Monday, April 21, 2008
The Storms at Bowling Green
I left the Lexington area following the Kentucky Bluegrass Parkway, a beautiful drive along a scenic route with out Billboards. Again, the trees were budding out and I, again, continue to never tire of seeing nature’s beauty along the way.
Near Bardstown, I exited the Parkway to take US-31E toward Hodgenville, an area where Abraham Lincoln was born and spent his young childhood. I did see a log cabin that had been claimed by previous owners, before the Nat’l Park Service, that it was the log cabin Abe Lincoln was born in. This particular area, known as Knob Creek, is an area where Lincoln was born and raised and is the only Kentucky area he remembers as a youth. In 1998, Congress passed and the President signed legislation authorizing the area to be added to the NPS by “donation only.” Many organizations and the State of Kentucky contributed funds for the purchase of the 228-acre farm. Exactly three years later, the area became part of the NPS as a unit of the Abraham Lincoln Birthplace National Historic Site. The structure is currently closed but you can walk around the area during daylight hours
Also in the area, is where Stephen Foster wrote the song “My Old Kentucky Home” at Bardstown and Abe Lincoln’s National Historic Site and Visitor Center is near Hodgenville. Unforfuntately, I didn’t go the Visitor Center as I turned the wrong way on KY-61 and by the time I realized it and found a turnaround spot, I was almost back to the Parkway. It’s on my list of places to see next time I get to Kentucky.
Back on the now Western Kentucky Parkway, starting at Elizabethtown, the country side is open with still rolling hills but more acreage devoted to farming and cattle raising. I turned southward onto the Wm H. Natcher Parkway to Bowling Green. After a few wrong turns and finally understanding the road layout of Bowling Green, I made it to the KOA campground on the west side of town and near I-65.
Upon checking the weather forecast for the area, I decided to leave the trailer hooked up, as strong and severe storms, with possible tornadic activity, was expected sometime in the night. Oh it came. The winds were very high and the rains came. Was I surprised the next morning, while watching the local news on TV, about the high winds causing a lot of building and tree damage in the area especially in the town of Bowling Green. Poking my head outside the next morning to see if anything had happened at the campground - nope just a few twigs down, no trees down or rolled RV’s and little Eggcarto was still upright. Apparently, the west side of town escaped the damaging winds.

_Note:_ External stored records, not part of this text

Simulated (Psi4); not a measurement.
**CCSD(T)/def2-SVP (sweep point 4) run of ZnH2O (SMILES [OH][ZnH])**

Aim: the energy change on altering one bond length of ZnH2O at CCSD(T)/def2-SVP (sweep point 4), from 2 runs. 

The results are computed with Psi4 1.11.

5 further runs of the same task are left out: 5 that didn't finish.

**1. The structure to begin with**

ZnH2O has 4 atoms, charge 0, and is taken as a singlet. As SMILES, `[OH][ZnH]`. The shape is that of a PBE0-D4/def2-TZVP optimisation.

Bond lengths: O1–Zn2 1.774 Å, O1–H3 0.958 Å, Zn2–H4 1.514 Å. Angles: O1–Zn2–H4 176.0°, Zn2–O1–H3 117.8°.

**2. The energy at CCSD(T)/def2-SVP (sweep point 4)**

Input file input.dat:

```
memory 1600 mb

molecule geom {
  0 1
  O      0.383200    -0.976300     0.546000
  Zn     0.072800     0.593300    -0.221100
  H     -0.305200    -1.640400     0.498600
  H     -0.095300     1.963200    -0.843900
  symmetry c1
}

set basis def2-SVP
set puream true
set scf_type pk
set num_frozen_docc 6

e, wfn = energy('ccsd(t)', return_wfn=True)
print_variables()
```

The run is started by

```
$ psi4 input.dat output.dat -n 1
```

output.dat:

I decided to stay another night (weather was expected to be nice) and get caught up on my blog. I had been encouraged by some area Casita owners to pay a visit to the National Corvette Museum, so put that on my list of things to do for the day.
My, my what a Museum that is. Even if you are not into cars, it is still worth stopping to see when you are in the area. Remembering when the first ones came out, I spent more time reminiscing with the 50’s and 60’s Corvettes as they have been my favorites over the years. The displays are attractive and the history is interesting. I ended up buying a couple of T-shirts.